Updated

A Venezuelan judge has ruled that anti-government opposition leader, Leopoldo Lopez, must stay in jail pending the start of his trial in August on charges of inciting violence at demonstrations earlier this year.

The judge handed down his ruling before dawn Thursday following marathon deliberations lasting three days in which Lopez's attorneys argued that the former mayor was being hounded for his political beliefs.

Lopez, 43, is the combative head of the Popular Will party. Before turning himself in to authorities in February, he had been spearheading a movement to force President Nicolas Maduro's resignation.

Authorities ordered his arrest after three people were killed February 12 during clashes between security forces and anti-government protesters that took place after peaceful demonstrations ended. At least 42 people have been killed on both sides in three months of unrest.

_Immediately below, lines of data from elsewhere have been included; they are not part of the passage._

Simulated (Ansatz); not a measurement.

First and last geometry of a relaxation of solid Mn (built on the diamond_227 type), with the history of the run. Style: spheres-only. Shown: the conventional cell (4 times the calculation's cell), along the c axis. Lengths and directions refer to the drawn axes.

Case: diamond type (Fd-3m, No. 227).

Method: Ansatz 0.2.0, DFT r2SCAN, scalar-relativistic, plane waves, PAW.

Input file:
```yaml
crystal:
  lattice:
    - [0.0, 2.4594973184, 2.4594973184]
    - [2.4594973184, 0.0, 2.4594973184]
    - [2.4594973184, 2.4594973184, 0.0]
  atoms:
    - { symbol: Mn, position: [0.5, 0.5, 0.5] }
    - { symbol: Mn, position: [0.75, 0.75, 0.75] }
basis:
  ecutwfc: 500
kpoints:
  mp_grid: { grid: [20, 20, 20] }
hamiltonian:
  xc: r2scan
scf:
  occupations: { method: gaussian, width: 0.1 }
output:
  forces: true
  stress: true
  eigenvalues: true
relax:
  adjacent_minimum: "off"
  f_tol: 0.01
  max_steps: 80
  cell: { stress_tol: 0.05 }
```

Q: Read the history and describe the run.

If convicted, the Harvard University-educated politician could face up to more than 13 years in jail. The trial is expected to begin in August, his lawyers said.

Maduro's arrest of his opponents has drawn widespread criticism abroad, with Amnesty International calling the charges against Lopez a "politically motivated attempt to silence dissent" at a time of mounting frustration with 57 percent inflation and record food shortages.

A report Thursday by the Geneva-based International Commission of Jurists described cases of arbitrary detentions and intimidation of student protesters and political leaders that point to a lack of independence for judges and prosecutors.

Also on Thursday, supporters read a letter from Lopez written by hand from the courthouse in which he accused the judge presiding over his case of "selling her conscience to the corrupt powers." In a similarly defiant tone, allies called for a mass demonstration Sunday in the same Caracas plaza where Lopez in February emerged from days of hiding to turn himself into authorities after delivering a fiery speech to a huge crowd.

Referring to Lopez as a "prisoner of conscience," David Smolansky, they mayor of Caracas' El Hatillo district, said the jailed activist's "only crime is thinking differently."

Each day of the preliminary hearing began for Lopez around 4 a.m., when he was woken in his cell at a military prison outside Caracas and taken under heavy police escort to a downtown courtroom, where proceedings lasted late into the night. Journalists and Lopez's wife were barred from attending the hearing.